The Sociable Company

I’ve recently started a very interesting project with some lovely people at Express Telephony. I’m working with them to develop a social media strategy for the business. Express Telephony is run by husband and wife team Martin and Karen Adams, who I first met when they contacted me following #twicket, the live village cricket match we streamed at Easter 2011.

My task is to assist them to raise their social media game, and to embed the skills and practices to maintain progress in the business. Express Telephony is a Universal Communications services provider to businesses. They provide telephony, mainly VOIP (Voice Over Internet Protocol) and internet connectivity to companies over a wide area radiating from their base in Hertfordshire across London and the Home Counties and into East Anglia, but they can operate anywhere really and have a few further flung customers. The business is based on personal service. As Martin Adams says, “… a lot of the time it becomes more about meeting a need than making a profit”. I saw this philosophy in action when I spent a day on the road with Martin visiting customers, and witnessed him solving numerous minor problems with care and attention to detail. I’m convinced that this is a key part of what sets the company apart in an industry dominated by a few big players offering standardised services which seem to be backed up by very inadequate customer services, leaving businesses without connection and communications for days, weeks and sometimes months at a time.

Martin and Karen can report a multitude of examples where customers have left them for a seemingly cheaper, standardised service, but have ended up coming back when they realised how poor that standard service is. In the modern world, businesses cannot afford to be cut off from their communications links, and they want someone to act promptly when there is a problem in this respect. And, of course, one of the key issues that Express Telephony faces is that a key part of its business is dependent on others, i.e. the pipes and wires (mainly wires, of the copper variety) that connect its services to the internet, are owned by others whose standards of customer service and attention to detail are often not in the same league.

This is why I am enjoying working with the business so much. I often say that it is pointless trying to graft a social media presence onto an organisation which is not, in itself, inherently social. Where social media works well in business (or in any other field really) is where it provides an outlet and amplification for social exchanges within the business and with external customers and partners. The way Martin and Karen engage with their customers makes it apparent that they really care about their needs, they want to help other businesses grow, and Express Telephony acts, in many senses, as a business development hub. I aim to help them expand that side of their operations, using social media as a tool for engagement.

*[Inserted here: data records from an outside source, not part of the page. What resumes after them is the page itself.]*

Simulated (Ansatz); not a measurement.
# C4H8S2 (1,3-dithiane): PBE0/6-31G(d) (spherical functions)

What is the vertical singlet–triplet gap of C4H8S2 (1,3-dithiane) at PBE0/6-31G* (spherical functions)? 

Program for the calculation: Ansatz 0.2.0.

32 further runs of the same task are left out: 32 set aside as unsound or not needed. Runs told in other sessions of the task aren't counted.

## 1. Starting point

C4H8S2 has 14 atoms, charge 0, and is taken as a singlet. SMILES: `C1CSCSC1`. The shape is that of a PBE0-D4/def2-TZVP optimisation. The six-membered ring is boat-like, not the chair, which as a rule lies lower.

This assignment has already been an interesting learning curve for me in that the northern home counties are one of the few areas of the country I have never spent much time in. So, I’ve seen some places which are new to me. I’ve been quite surprised at how rural Hertfordshire and Bedfordshire are. And, in an internet and telephony sense that still means poor connections, in most of those places. I have witnessed at first hand how Martin works miracles with multiple lines and bonded cables to eke every last Megabit out of those old copper lines, and he really is something of a miracle worker in that respect. It is another reason why, when customers turn to another provider, they often get a poorer service as those suppliers are unable to make these adjustments.
I’ll be blogging more about my journey with Express Telephony over the coming weeks. In the meantime, you might want to check them out on Twitter @Express_Tel on Facebook and Linkedin

Here is a presentation Martin Adams from Express Telephony did at a BNI event


3 thoughts on “The Sociable Company

  1. Really interesting post John, there are lots of SMEs with the same ethos as Karen and Martin, and this project will highlight the care and dedication they put into their businesses. I know at first hand how much they care about their customers, as many times they have given up their personal life because they put the business first and serve it with total dedication. This is something that is sadly lacking in big business where people only work from 9-5. This is also where social media will win, because big orgs just don’t get IT, as you rightly say, they aren’t social, they exist to make profits. The smaller businesses are the lifeblood of this country, and its such a shame many are rural and at the wrong side of the digital divide.

  2. In response to John’s blog post, I’d like to say a big thank you to John for his kind words. We’ve only just started out on this journey together but already we’ve been hugely encouraged by John’s advice and ideas on how to use social media in our business. Express Telephony is an internet service provider connecting people to the infrastructure that gives them access to the digital world. But we’re also a communications service provider and we provide businesses with the best communication tools they can use once they are connected to the internet. In the last few years we have gone from a world that was ‘connected’ to a world that is now ‘hyperconnected’. Each new connection enables people to become members of a global society where consumers can easily communicate, not only with each other and with large organisations, but with SMEs and local businesses too. Social media may be viewed by some as just another channel of communication, but it is social communication on a huge scale. Small businesses are really at a disadvantage if they’re not using social media but we, like many others, have only been dipping our toe into the water to test it out. It is a great privilege for us to work with John on this project and he is giving us the confidence to jump in with both feet!

  3. In response to the comment made by Chris, I agree that we are probably no different from many other SMEs and the people who run them. Money will never be the sole motivator for most of us in the smaller enterprises. Instead we seek satisfaction from making a difference. We look at giving customers a better service experience and developing lasting relationships with them. As Chris mentions, we have to be flexible with our time and we have to be prepared to go that extra mile, something that larger organisations and industry giants find difficult to do. We appreciate the importance which businesses place on having their data and telephony services running smoothly. Perseverance is needed when trying to resolve any technical issues that may arise, especially when providing an internet service running over an aged and creaking copper network. Unfortunately, carrying out the repair or replacement of the physical network outside of the customer premises is the part that is out of our control but we can keep nagging those who are responsible for this. Regrettably this type of connection is still the only one available to most of us across the UK, and will be for the foreseeable future, unless you are lucky enough to reside in the area where Chris and members of her local community are building their own gigabit Fibre-to-the-Home network. B4RN is an amazing project being built by extraordinary people. Those remaining on the wrong side of the digital divide (including many city-based businesses and households) are understandably envious of the people in B4RN’s rural community who live and work in picturesque hamlets and are now receiving one of the world’s fastest internet connections. Kudos to Chris and the team at B4RN.